As the second payment services directive (PSD2) is set to take effect in Europe next year, Mastercard wants to test out its fingerprint-scanning cards in the U.K.
PSD2 sets out the requirements for SCA, an identity verification procedure that leverages multifactor authentication (MFA). SCA pulls in factors such as ownership (i.e., the transaction is coming from a device that is recognized as belonging to the consumer) and inherent traits (biometric identifiers like fingerprints and retinas). In addition, there will be further requirements for contactless payments, including asking the user to enter their PIN (or use their fingerprint) to verify every fifth transaction made on the card.

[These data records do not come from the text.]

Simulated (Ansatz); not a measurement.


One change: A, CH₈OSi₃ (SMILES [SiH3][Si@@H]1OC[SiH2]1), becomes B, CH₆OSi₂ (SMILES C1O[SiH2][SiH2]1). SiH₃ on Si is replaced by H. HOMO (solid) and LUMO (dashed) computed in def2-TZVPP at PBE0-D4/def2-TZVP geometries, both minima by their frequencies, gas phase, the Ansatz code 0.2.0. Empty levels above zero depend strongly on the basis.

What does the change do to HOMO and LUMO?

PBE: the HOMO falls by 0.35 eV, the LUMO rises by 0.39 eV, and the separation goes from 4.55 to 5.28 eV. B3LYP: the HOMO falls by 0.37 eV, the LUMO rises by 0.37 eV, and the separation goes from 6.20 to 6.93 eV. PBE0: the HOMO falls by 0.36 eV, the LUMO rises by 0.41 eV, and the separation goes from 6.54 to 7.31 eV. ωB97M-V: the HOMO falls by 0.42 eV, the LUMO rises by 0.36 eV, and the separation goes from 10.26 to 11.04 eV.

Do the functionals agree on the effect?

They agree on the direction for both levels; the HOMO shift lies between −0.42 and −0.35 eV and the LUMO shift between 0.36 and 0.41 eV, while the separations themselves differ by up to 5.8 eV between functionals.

According to City A.M., Mastercard’s biometric card, which is already under trial in South Africa, combines chip technology with a fingerprint scanner to verify the cardholder's identity when making purchases in-store or online. A company spokesperson revealed that Mastercard is in talks with all of its banking partners to find out if it can expand its trials to the U.K. While nothing is currently planned, "we're ready for a pilot and we'd love one" to happen, said the spokesperson.
Though PSD2 is on the horizon, a recent report found that many merchants have yet to even think about how they will respond to the new rules. Some are playing the wait-and-see game; others are gambling with which rules to follow and which to ignore until the consequences of non-compliance become more clear. However, Mastercard has predicted that 1 in 4 online sales will require identity authentication to complete a transaction after the PSD2 regulation goes into effect in 2019, an increase from just 1 to 2 percent of transactions today.
"The use of passwords to authenticate someone is woefully outdated, with consumers forgetting them and retailers facing abandoned shopping baskets," said Ajay Bhalla, president of global enterprise risk and security at Mastercard. "In payments technology, this is something we’re closing in on as we move from cash to card, password to thumbprint, and beyond to innovative technologies such as artificial intelligence. It’s far easier to authenticate with a thumbprint or a selfie, and it’s safer too."